Later I left my hometown and went off to college. The college I went to was the first college in the Southern Collegiate Association to integrate. I was in the first class that graduated Blacks. The first Black I met and became friendly with was a young woman from Dallas, a hauntingly beautiful woman who was very light skinned, almost white, with freckles across her nose. We would stand by each other and talk and one day I told her I wanted to kiss her and she said she wanted to kiss me too but she said we knew we couldn't kiss. It wasn't allowed. I grabbed her and kissed her right there in the college Union Building, up on a balcony overlooking a big huge room full of White kids. After that kiss, there was nothing; no reaction from the Whites or the Blacks.

An incomplete story...because still to this day my people, White people, are still stunted by their fear and distrust and total ignorance of Black people--they still judge Black people in terms of White measures. And I feel most of my people are still racists, though a lot of them don't won't to be except they have been so trained in racism...

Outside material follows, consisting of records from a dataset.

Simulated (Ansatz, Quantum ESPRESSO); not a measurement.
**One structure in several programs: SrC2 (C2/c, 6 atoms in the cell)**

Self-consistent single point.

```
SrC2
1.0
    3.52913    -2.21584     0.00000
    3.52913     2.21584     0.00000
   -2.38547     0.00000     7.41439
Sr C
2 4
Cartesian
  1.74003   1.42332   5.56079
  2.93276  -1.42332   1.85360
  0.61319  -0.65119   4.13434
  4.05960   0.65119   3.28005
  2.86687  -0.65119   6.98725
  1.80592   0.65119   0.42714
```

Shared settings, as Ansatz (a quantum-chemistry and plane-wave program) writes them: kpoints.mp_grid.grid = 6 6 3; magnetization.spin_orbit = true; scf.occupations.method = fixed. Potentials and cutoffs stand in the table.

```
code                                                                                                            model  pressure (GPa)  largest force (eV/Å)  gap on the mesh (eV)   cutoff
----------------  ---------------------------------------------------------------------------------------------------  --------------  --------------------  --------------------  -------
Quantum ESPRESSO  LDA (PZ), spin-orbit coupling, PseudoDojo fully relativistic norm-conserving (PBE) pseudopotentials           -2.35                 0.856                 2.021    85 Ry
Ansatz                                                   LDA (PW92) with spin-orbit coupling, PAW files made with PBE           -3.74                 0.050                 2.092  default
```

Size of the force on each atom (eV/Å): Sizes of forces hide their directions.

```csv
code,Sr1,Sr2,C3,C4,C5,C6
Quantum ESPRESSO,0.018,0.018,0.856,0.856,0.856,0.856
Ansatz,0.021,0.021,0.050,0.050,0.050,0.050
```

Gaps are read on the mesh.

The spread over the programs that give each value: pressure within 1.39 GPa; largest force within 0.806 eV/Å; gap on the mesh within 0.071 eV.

Yes, White people still think white stands for purity. That's what that white means in our red, white, and blue flag. As long as White represents purity and goodness and Black represents darkness, evil, that which smells, we'll never all be equal like Tom Jefferson said we were in his Constitution. He himself was a hypocrite when it came to all men being created equal and so still are Whites.

I have separated recently from a Black woman I've been involved with since I met her in 1975. The separation happened when one day I was talking confidently about my experiences with Black people and what my parents had taught me, and I started singing the little diddy: "Jesus loves the little children, all the children of the world/red and yellow, black and white, they are precious in his sight/Jesus loves the little children of the world," and my friend of 30 years suddenly turned on me and angrily called me a racist Texas dumb son of a bitch. "The trouble with you White people. You think you know everything. You think you're so fucking good because you had a family that was fair--fair hell, they were racists. You White people will never understand that you will always be racists in Black people's eyes no matter how hard you try and prove you're not." That broke my heart. And though this woman and I continued on and off for a while, the harmony of our relationship was gone and instead of having fun together, we began arguing constantly, always the argument returning to me being a racist and she couldn't stand me anymore. Love left the stage and hate took its place.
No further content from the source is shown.